Jo is the great, great ,great granddaughter of the great, great ,great Juliet Margaret Cameron.
By chance I met Jo, two years ago and without knowing of her connection to JMC I felt drawn by her free, lively spirit and sensual way of looking at life.
We spent an afternoon together. I learnt how loss and suffering had made JMC need to create, as if to fill the hole that death had created .I was saddened that she was thought less of by her family, though it's so often the case for anyone who goes their own way and doesn't fit into what the family seems to stand for.
In Jo’s words….
Julia Margaret's only daughter Julia died in childbirth - a portrait of the child that killed her,, hangs on my sitting room wall.
Her husband Charles Norman, who greatly resembles my handsome brother Charles, was desolated by her loss. It was clearly a love match. Pictures taken of Julia and Charles, by JMC, winding herself around her husband like a little sensual cat, were most unusual for the mid 19th-century. But then JMC never did what anyone expected of her. She was lucky enough to have a loving tolerant husband.

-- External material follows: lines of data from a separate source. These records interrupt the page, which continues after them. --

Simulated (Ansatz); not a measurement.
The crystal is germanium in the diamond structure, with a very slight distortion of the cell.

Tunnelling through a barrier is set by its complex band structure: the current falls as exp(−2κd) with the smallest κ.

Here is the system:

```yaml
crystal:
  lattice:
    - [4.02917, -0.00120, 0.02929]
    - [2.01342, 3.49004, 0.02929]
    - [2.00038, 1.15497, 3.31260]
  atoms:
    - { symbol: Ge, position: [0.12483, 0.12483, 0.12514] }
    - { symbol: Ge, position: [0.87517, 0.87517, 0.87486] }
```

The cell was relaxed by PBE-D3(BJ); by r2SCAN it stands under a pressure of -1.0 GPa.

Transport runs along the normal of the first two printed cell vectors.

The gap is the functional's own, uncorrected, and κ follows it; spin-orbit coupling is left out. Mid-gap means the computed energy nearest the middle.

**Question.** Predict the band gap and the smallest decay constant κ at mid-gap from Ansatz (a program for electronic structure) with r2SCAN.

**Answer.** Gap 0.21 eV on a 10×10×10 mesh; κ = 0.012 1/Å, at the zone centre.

My great grandfather Archie, JMC's grandson, married a snobbish woman called Mildred Wake. Anything even slightly out of the most proper, philistine, upper class propriety was stamped on hard, and I think this is why following generations were almost ashamed of JMC and she was treated as an object of fun. This made me feel very cross as I found out more about her. I felt intense admiration for her - not just for her photography, but for her great kindness and generosity towards orphaned Anglo-Indian children and other waifs and strays. She adored beauty, and that trait was passed down.
JMC was business minded as well as everything else. She didn't allow social propriety or her gender to get in the way of her life as a working artist. What she did was no genteel hobby but a source of revenue as well as satisfaction. She was also scientific, corresponding even as a very young woman with Sir John Herschel, who invented and named photography. She travelled without any sense of boundaries, in a way that I long to now. If I can just produce one creative thing that people really like, I will feel I have lived up to her, but my medium is words.
I love her energy. The fact that she was middle aged and had to get child stuff out of the way to get going. I think that is very common for creative women. Having and bringing up children is, or should be, a supreme act of creation. It needs to lessen as an overwhelming passion to allow other creativity to emerge.